Deployment Tuning and Optimization

In addition to Spark default tuning, what can be done in Zetaris to aid in optimization and performance tuning of Spark Cluster resources

Spark configuration Parameters

Fair Scheduler

Pushing Predicate Aggregation to the Source

Cost based and Rules Based Optimization

First, get an understanding of Zetaris Deployment Fundamentals. 

Spark configuration Parameters

Running MPP queries splits the query into multiple stages, which can all run in parallel. Thus each table in a join could be run in its own parallel stream. The proviso in this case is that there are enough nodes in the cluster to run each section / stage in parallel. Spark’s adaptive query optimization is able to dynamically detect skewed partitions and allocate CPU resources to the relevant partition, on the fly.

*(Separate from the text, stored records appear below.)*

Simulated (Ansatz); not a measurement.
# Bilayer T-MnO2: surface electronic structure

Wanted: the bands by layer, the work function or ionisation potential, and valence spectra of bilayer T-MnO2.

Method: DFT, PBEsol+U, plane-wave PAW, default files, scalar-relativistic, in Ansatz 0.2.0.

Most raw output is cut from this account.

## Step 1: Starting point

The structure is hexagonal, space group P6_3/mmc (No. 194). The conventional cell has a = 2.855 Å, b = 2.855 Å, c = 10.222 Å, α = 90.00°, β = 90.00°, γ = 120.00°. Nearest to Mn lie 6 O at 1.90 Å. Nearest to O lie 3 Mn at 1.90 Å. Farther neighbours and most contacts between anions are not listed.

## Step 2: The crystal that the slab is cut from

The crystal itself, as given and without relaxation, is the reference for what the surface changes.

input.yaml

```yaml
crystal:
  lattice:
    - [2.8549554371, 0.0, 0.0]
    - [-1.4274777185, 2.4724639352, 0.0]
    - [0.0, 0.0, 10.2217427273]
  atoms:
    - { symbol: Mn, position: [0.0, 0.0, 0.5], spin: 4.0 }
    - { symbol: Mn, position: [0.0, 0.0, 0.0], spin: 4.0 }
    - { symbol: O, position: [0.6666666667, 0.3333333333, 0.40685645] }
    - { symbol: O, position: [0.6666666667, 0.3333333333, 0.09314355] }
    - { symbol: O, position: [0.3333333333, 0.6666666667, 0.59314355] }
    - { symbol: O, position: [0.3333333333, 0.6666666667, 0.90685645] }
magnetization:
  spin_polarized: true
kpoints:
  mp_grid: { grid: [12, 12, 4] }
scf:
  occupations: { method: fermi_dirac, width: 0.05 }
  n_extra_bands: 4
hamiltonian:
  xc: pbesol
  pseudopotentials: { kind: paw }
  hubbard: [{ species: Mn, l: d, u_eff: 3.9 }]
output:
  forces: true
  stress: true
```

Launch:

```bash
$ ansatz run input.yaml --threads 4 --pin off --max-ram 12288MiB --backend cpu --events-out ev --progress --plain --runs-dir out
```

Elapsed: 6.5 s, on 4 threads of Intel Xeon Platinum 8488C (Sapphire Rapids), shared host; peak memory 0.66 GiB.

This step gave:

Tweaking the maximum number of tasks for a shuffle or join can result in improved performance. This is done by adjusting the configuration parameter spark.sql.shuffle.partitions. This is set to 200 by default, but adjusting it to match the number of CPU cores across the cluster has been shown to provide significant performance enhancements.

Tweak the metadata cache TTL [default 1000]. The default setting of 1000 for the spark config parameter spark.sql.metadataCacheTTLSeconds means that cached execution plans are never expired. An alternate setting of 3600 (seconds) will ensure that cached plans are flushed after 1 hour.

FAIR Scheduler

By default, a FIFO scheduler is used, meaning that any incoming queries in the job queue will be executed when there are available CPU resources. This means that for the end user, total elapsed time will include queueing time (which is variable) and could result in lengthy delays in responses.

The graphic above shows how the last job was queued but only executed once the CPU resource was freed up from other previously running jobs.

Using Zetaris FAIR scheduler allows a time-slicing mechanism to increase the number of concurrent jobs.

The screenshot above shows that the third job had started to execute before the physical completion of the other current jobs in the queue. Queueing time is reduced and overall response / elapsed time is reduced to provide improvised performance for the end user.

With the release of Spark 3.3, the Volcano scheduler will be supported for Kubernetes based implementations. This allows fine-grained resource management leading to improved performance of large-scale data analysis. This will also eliminate node resource deadlock.

Pushing Predicates aggregation to the Source

IF a join compares different data types, type casting is required for the join to succeed. When this type casting is done, the predicates of the join are able to be pushed down to the source.

Aggregation (MIN, MAX, AVG, SUM, COUNT together with GROUP BY) can be pushed down to the source. Spark generally scans all data sources and aggregates by shuffling the data. Zetaris automatically pushes the aggregation to the source (which generally does it a lot faster) and avoids the shuffling operations for aggregation in Spark.

Rules based and cost based optimization

Rules based optimization takes place in Zetaris. A typical example is column pruning. If an inner query contains select * but the outer query has explicitly stated select columnA, columnB, then not all the column are required, therefore resulting in less data needing to be retrieved from source and consequently speeding up the query runtime.

Cost based optimizations relies on statistics and using these statistics (which are stored internally in Zetaris as part of the metastore) the most optimal execution path is chosen that incorporates cardinality, join type and column distribution.